We are extremely lucky with both sets of grandparents. All four of them want to be involved in the boys’ lives, they are genuinely interested and incredibly loving towards the chaps.
We definitely don’t take this for granted, as this is not always the case and frankly I believe it is every grandparent’s right to decide how involved (or not) they want to be. It is not always fun and games, especially with twins.
The only problem with our grandparents is that they don’t live in the same country as us. My parents live a 3h flight away, and my husbands’ a 24h flight away. Yes, they literally could not be more far away. So in our everyday life we don’t have a so called safety network. If something unexpected happens or the boys get ill, we have to rely 100% on our wonderful au-pair and the ability to work from home.
It is not easy, sometimes it terrifies me to think that there is no one to help and
also I feel sad for the boys. Sad that they don’t get to see their grandparents that often or their cousins, aunts and uncles.
This also means that when we are all together, it is very intense “being together”. It’s not about getting together for a Sunday lunch or dropping the kids off to grandma’s house for a sleepover, it’s about living our everyday life with us, being together pretty much 24/7.
But one of the reasons why I think they want to be involved, is because we let them. We let them come into our house and truly be “at home”. We let them do everything they want to do with the boys and participate in the boys’life in all possible ways, and we let them give advice and voice their opinions.
Last year when the boys were newborns, our kiwi grandparents came over and stayed with us for three months. They helped us tremendously by participating in everything; feeding, bathing, night feeding, going to the doctor, keeping them entertained and happy. Being a new parent is a very overwhelming time so to have their support and experience was wonderful.
When they went home they left behind two babies that couldn’t do much and when they returned this year they came to something completely different: two one-year-olds, who are walking and communicating and making a constant mess of everything.
So what about in the meantime? A year is a very long time not to see each other, especially in the life of babies.
I think it is the responsibility of us, the parents, to keep the grandparents in the mind of the boys. So how do we do it? We have grandma’s and grandpa’s pictures on the wall in the boys’ room and we look at them and tell the boys who is in the picture. We talk to the boys about grandma and grandpa and Skype regularly.
And the other way round? Again, our responsibility. We want to keep the grandparents on top of everything that is going on in the boys’ life. What they are learning, what they are doing, who they are meeting.
And how do we do this? About once a month I put together a Picasa “letter” from the boys with photos and stories about what has been going on. We tell them how much we miss them and love them.
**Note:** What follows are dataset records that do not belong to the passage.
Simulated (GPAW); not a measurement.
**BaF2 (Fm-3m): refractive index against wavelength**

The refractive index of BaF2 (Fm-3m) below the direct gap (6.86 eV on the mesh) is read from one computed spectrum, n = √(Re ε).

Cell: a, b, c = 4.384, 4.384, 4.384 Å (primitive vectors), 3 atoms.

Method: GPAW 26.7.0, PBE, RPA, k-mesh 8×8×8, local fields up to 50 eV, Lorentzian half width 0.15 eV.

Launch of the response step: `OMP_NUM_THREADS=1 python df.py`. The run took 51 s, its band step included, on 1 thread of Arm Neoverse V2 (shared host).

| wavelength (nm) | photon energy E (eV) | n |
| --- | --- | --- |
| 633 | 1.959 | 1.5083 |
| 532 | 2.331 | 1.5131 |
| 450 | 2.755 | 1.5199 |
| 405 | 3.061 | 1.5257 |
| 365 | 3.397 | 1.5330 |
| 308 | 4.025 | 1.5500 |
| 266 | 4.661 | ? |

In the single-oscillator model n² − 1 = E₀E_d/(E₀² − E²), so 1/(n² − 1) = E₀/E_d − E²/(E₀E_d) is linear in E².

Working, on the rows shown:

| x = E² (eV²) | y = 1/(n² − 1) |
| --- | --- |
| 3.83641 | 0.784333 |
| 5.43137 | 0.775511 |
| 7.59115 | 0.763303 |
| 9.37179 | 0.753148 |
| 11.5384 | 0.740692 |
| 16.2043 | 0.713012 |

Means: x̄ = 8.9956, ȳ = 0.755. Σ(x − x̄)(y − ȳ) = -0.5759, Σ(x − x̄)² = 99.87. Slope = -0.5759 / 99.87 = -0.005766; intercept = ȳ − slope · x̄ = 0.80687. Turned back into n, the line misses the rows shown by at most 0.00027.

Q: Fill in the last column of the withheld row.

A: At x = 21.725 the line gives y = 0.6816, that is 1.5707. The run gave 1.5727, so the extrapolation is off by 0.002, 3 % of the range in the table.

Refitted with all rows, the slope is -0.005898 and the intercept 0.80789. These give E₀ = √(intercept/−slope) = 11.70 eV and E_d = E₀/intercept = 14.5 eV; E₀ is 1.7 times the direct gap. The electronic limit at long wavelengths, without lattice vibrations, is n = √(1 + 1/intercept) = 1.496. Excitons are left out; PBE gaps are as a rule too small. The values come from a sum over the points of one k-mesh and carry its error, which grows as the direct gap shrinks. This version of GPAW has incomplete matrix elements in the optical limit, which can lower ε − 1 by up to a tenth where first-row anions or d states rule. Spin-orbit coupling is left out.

At the end of the day I try not to worry too much about our situation. This is our life and this is how it is. We are incredibly lucky to have such wonderful grandparents. And on top of the fabulous four we also have great bonus grandparents; my aunt and uncle, my sister-in-law’s parents, my husband’s lovely aunt and uncle. All wonderful people, there to help and form the village that raises our boys.
Have a safe journey home grandma and grandpa. See you next year. Even if you are far away in distance, you are always close to our heart.